WASHINGTON, -  Today, The Manufacturing Institute, in partnership with Alcoa Foundation, hosted the first event of a STEP (Science, Technology, Engineering, and Production) Forward networking series developed to provide women in manufacturing an opportunity to hear from women industry leaders. While women make up about 47 percent of the labor force, they only represent 27 percent of the manufacturing workforce. The Manufacturing Institute and Alcoa Foundation are committed to improve and tackle this glaring statistic through the STEP Forward series. In addition, the findings of a national story were presented, which focuses on the collective perspective of 600 women in manufacturing.

The STEP Forward event was held with manufacturers to discuss current strategies and develop new concepts for advancing and retaining female talent. The women heard personal advice, inspiring stories, and key takeaways from Iowa Lieutenant Governor Kim Reynolds; previous STEP Ahead Honorees, Terri DeRoin from Phoenix Closures and Rebecca Guinn from John Deere; and Cindy Barnett, area manager at Alcoa.

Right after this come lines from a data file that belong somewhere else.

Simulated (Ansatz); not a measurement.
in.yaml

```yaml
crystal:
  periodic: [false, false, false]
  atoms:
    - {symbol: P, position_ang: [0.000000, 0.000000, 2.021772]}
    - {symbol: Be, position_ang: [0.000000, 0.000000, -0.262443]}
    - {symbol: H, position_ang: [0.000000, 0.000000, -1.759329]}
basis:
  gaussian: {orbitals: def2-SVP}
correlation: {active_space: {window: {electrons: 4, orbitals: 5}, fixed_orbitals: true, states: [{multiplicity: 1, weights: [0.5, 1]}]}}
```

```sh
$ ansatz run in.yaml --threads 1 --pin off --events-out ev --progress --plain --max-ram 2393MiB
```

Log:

The STEP Forward networking series, created as part of the STEP Ahead initiative, is building on the STEP Ahead leadership pillar and encouraging participants to join the STEP Ahead Pledge. The Pledge is a commitment from women in the industry to promote the importance of manufacturing careers through a variety of options that include, advocating for the industry, mentoring young girls, developing or joining an affinity group to generate ideas and share best practices, supporting manufacturing education, and promoting personal development.
In concurrence with the STEP Forward event, The Manufacturing Institute, Deloitte, and APICS Supply Chain Council released the “Minding the manufacturing gender gap: How manufacturers can get their fair share of talented women.” The joint study represents both the collective perspective of 600 women in manufacturing, as well as the voice of manufacturing leaders, and calls upon manufacturers to tap into the full power and potential of women to improve the United States’ manufacturing sector’s ability to compete worldwide.